#1
I am a firm believer that having good guitar tone is an essential part of being noticed and being successful as a band. Even almost more important that songwriting in some cases.

If i see a band live and they have horrible guitar tone, i probably will not take them seriously. If I see a band that has decent guitar tone, I think, ok cool. If i see a band that blows me away with how they sound, no matter how awkward they looked or how boring their music was, i would be all over the music.

So many bands, (well within the music i listen to) stick with the status quo, and oddly enough, usually the ones who have unique guitar tone are the ones that get huge, even if they aren't the most musically minded. But often times they come hand in hand.

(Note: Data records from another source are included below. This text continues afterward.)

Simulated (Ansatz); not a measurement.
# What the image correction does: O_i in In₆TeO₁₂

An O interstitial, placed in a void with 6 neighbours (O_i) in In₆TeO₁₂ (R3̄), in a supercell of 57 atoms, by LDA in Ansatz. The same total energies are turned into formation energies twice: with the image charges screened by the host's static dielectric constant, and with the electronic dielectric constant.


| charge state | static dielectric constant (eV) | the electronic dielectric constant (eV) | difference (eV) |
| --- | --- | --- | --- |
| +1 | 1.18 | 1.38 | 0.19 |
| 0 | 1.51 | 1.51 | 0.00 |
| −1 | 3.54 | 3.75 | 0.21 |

Thats why im always an asshole and tell people not to get hybrid amps, newer less responsive tube amps, and stuff like that. Coming from someone who played a peavey valveking for a year and than bought an older tube amp, the difference is incredible. You realize you are a sloppy player, and you develop your own nuances and your own playing style as you figure out how to get everything you play sound like "you"

discuss?
Quote by shakin'cakes
First of all, I enjoy deathcore for it's complexity and it's the only genre heavy enough for me



Quote by Highway60Bob
I want an amp good for playing hippie tunes. I want it to be an actual amp, not a tube amp.
#2
Tone is everything.
Everyone is entitled to an opinion.

Feel free to express yours so I can make an informed judgement about how stupid you are.
#4
It's all subjective.

From a personal standpoint, you could have the best technique and style in the world but I'd still throw batteries at you from the nosebleed section if your tone was bad.
Everyone is entitled to an opinion.

Feel free to express yours so I can make an informed judgement about how stupid you are.
#5
I don't know if I would appreciate Maiden nearly as much if it weren't for Adrian's sick tone. I think it's extremely important, at least in most genres.
The playground of the world
#6
without good tone no one will like you. even nonmusicians won't respond well to someone with bad tone. there's a reason why the general public will listen to a santana solo. he has amazing TONE. if he had crappy tone, NO ONE would listen to him. So i'd have to agree that tone is definitely everything. however some people say tone comes from your hands, not so much your amp. i'm completely against that. i think some tone does come from your own hand but i think MOST tone that the general public will hear is coming from your amp and amp setting
#7
Well, considering TONE IS YOUR SOUND It's really important but you also need to know how to play well.
#8
i would have thought that this doesnt need to be discussed...of course its vital to your overall sound and i agree with the tube amps, cant beat a proper driven class A amp.

had trouble thinking of a thread topic pmeg?!
#9
no i just wanted to discuss this because people seem to not care about it enough.
Quote by shakin'cakes
First of all, I enjoy deathcore for it's complexity and it's the only genre heavy enough for me



Quote by Highway60Bob
I want an amp good for playing hippie tunes. I want it to be an actual amp, not a tube amp.
#10
i believe most of what your saying has merit, and is correct enough to maybe even be called true. but there are some exceptions and differences in what you say as to how i matured as a musician. if i were to have read this 5 years ago i probably would have wholeheartidly agreed with you but i will address particular points


I am a firm believer that having good guitar tone is an essential part of being noticed and being successful as a band. Even almost more important that songwriting in some cases.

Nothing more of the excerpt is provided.